Editor’s Note: Blue Origin has scrubbed the Tuesday, Dec. 18 launch due to a ground infrastructure issue; the next launch attempt is to be determined depending on weather forecast.
Before a NASA technology makes it to orbit or lands on another planet, researchers test – and retest – it in space-like conditions. These tests often take place on Earth, but some payloads take a trip to suborbital space for a few minutes of valuable microgravity testing.
Blue Origin’s New Shepard rocket will venture into space with nine NASA-sponsored technology payloads onboard no earlier than Dec. 18 at 8:30 a.m. CST. The company’s live launch webcast will air on NASA Television and the agency’s website.
Blue Origin’s New Shepard reusable, suborbital rocket.
Credits: Blue Origin
Technologist Frank Robinson from NASA’s Goddard Space Flight Center in Greenbelt, Maryland, is scheduled to fly his microgap-cooling technology aboard the fully reusable Blue Origin New Shepard launch.
Credits: NASA Goddard/Bill Hrybyk
Carthage College students and Microgravity Propellant Gauging team members Taylor Peterson and Celestine Ananda observe tanks during a parabolic flight in Nov. 2018. The suborbital payload is smaller and designed to test how the gauging technology will work with settled, non-sloshing liquids.
Credits: Steve Boxall/Zero Gravity Corporation
Suborbital space is the perfect environment for researchers to test experiments, edging them closer to inclusion on future exploration and science missions. NASA’s Flight Opportunities program gives researchers this access, funding flights on Blue Origin and other commercial providers.

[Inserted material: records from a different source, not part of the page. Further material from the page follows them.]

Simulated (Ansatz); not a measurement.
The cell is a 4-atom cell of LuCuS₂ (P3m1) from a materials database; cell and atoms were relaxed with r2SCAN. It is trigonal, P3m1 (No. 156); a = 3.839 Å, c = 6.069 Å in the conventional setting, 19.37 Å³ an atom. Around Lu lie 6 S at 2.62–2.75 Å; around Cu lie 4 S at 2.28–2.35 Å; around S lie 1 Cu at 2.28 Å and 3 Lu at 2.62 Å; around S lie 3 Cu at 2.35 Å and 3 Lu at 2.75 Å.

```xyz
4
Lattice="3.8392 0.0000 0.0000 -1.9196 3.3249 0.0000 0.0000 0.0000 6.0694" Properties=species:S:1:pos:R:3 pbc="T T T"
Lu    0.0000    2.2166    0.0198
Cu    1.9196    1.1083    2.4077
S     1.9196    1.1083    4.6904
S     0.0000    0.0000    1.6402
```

The New Shepard launch will mark the third suborbital flight by Blue Origin with NASA-sponsored payloads onboard and the first full mission dedicated to bringing NASA technology payloads to space. “This flight is focused on the nine technologies from government, academia and industry,” said Campaign Manager Ryan Dibley from NASA’s Armstrong Flight Research Center in Edwards, California. “NASA is thrilled to have established flight providers and partners supporting new technology development with wide applications.”
The nine payloads scheduled for the New Shepard flight are:
- Collection of Regolith Experiment (CORE)
University of Central Florida in Orlando
Missions to asteroids pose technical challenges unlike those to larger bodies. This experiment will test a dusty asteroid regolith retrieval method. CORE will measure how well the collecting technology performs in space and analyze how dust is kicked up on contact.
- Collisions into Dust Experiment (COLLIDE)
University of Central Florida
Dusty planetary surfaces complicate tasks that may be considered easy here on Earth. This experiment simulates the disturbance of dust particles in space. The data could inform architectures for future human and robotic exploration missions to the Moon, Mars and beyond. COLLIDE also flew Dec. 13 on Virgin Galactic’s rocket-powered winged spacecraft.
- Electromagnetic Field Measurements
Johns Hopkins University in Baltimore, Maryland
Modified commercial off the shelf technologies will characterize the electromagnetic field inside and around New Shepard during flight. The demonstration aims to optimize the sensor suite for suborbital vehicles in order to routinely profile the electric field of Earth’s atmosphere. This data can be used to study the role of aerosols, cosmic rays and more in the atmosphere.
- Flow Boiling in Micrograp Coolers – Embedded Thermal Management for Space Applications
NASA’s Goddard Space Flight Center in Greenbelt, Maryland
Flow boiling in microgap coolers is a thermal management technology with potential exploration applications, including power generation systems, 3D integrated circuits and more. Power generation systems are important for a sustained presence on the Moon or Mars and 3D integrated circuits are a key enabler for autonomous robots with artificial intelligence.
- Microgravity Propellant Gauging Using Modal Analysis
Carthage College in Kenosha, Wisconsin
Spacecraft, like cars, have fuel gauges. However, gauging the amount of fuel remaining is a challenge when it is floating around inside a tank in space. This technology is new technique for measuring the mass of liquid in a propellant tank. It hopes to improve low-gravity fuel mass gauging for future crewed missions to the Moon and Mars.
- Suborbital Flight Experiment Monitor-2 (SFEM-2)
NASA’s Johnson Space Center in Houston
This instrument is designed to characterize the environment inside a vehicle, including acceleration, cabin temperature, pressure, carbon dioxide and acoustic measurements. Multiple suborbital flights provide testing of sensors that could be used on crewed spacecraft.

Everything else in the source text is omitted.